5 Replies Latest reply on Apr 26, 2010 9:16 AM by Bill McEachern

    Averaging Von Mises Stress

      A recent comparison test between two alternate shapes used in an assembly simulation has me wondering if averaging listed stress values within some percentage of peak values is a viable practice in determining the more favorable outcome.  I've heard of this practice before but I'm not clear on what elements in the overall test should be removed from the stress output used to calculate the average, i.e. how far do you go in removing the outlyers.

       

      Regards,

      Dave Trent

        • Re: Averaging Von Mises Stress
          Ameer Chilakala

          Hi Dave,

           

          I did not understand your problem, can  u provide more information.

            • Re: Averaging Von Mises Stress

              Hi Ameer,

               

              If you list the element or node Von Mises stress values on a completed linear static test you can import these values into XL and create graphic plots of stresses.  I've been told that an exceptable way to evaluate results (for comparison between two similar tests) is to average the values.  The purpose is to remove node or element peaks that occasionally occur on a very few elements.  Assuming this is true, I'm wondering if anyone has experience using this technique and, if so, how to decide which elements to include in the data set (you wouldn't want to use all of the elements since the potentially large number of elements that see little or no stress would skew the results).

               

              Regards,

              Dave Trent

            • Re: Averaging Von Mises Stress
              Bill McEachern

              Hi Dave,

              I would suggest you put a picture of the geometry. This whole subject has many facets which would affect what you are trying to sort out. Stress singularities would need to be sorted out, along with bad element geometries. What is the yield stress of the material - assuming it is a ductile metal here (at least some what and you are looking at  Von Mises stresses). If ti isn't a fatigue issue things are far easier to sort out. If it is a fatigue issue then things can be a lot more complicated in my view. The whole averaging idea needs to be supported by a comprehensive strategy and probably by some sort of empirical data as well. Alternatively a non-linear analysis maybe the way to go. It does look like design 2 produces lower stresses though it may not matter much if this is a fatigue application combined with a stress singularity.

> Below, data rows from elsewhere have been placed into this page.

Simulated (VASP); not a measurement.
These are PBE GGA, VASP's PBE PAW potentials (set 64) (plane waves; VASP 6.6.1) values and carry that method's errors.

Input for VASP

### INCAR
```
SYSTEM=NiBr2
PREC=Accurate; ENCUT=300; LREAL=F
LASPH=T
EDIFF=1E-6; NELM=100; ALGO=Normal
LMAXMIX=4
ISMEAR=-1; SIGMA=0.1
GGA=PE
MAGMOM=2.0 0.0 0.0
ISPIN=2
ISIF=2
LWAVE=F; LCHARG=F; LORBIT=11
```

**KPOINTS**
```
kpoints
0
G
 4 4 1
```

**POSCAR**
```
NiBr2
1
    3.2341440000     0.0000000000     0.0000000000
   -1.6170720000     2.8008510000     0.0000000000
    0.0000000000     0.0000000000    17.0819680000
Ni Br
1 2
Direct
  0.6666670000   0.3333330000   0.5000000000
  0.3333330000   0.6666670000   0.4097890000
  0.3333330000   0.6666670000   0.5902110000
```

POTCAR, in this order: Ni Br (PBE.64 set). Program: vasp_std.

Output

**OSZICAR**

                • Re: Averaging Von Mises Stress

                  Thanks Bill,

                   

                  I agree with your suggestions although I should add that the purpose of my question was to delve into the subject in general.  This might be counter to your point that there are too many facets to consider on the subject although, since I'm currently limited to linear static testing (always on tool steel), I consider dynamic or fatigue conditions based on the linear static results.  As you point out, the conditions beyond yield can be corrected using a dynamic test but in the case of linear static results, is it possible to use the extreme stress values to bias the linear static results?  Your comment on bad element geometries is particularly relevent here.  Although I expect mesh adaptive convergence to correct for some extreme conditions, It's still common to see the occasional singularity-like elements that I often choose to ignore depending on conditions and location.

                   

                  Regards,

                  Dave Trent

                    • Re: Averaging Von Mises Stress
                      Bill McEachern

                      In the real world you don't get singularities - you get non-linearities. The other option I use is to put in a continuous approximation (a fillet typically) and find out what sort of radius produces the limit I am looking for with a mesh independent solution. That should provide some insight. Then its all about the gradient and how fast the crack will propagate.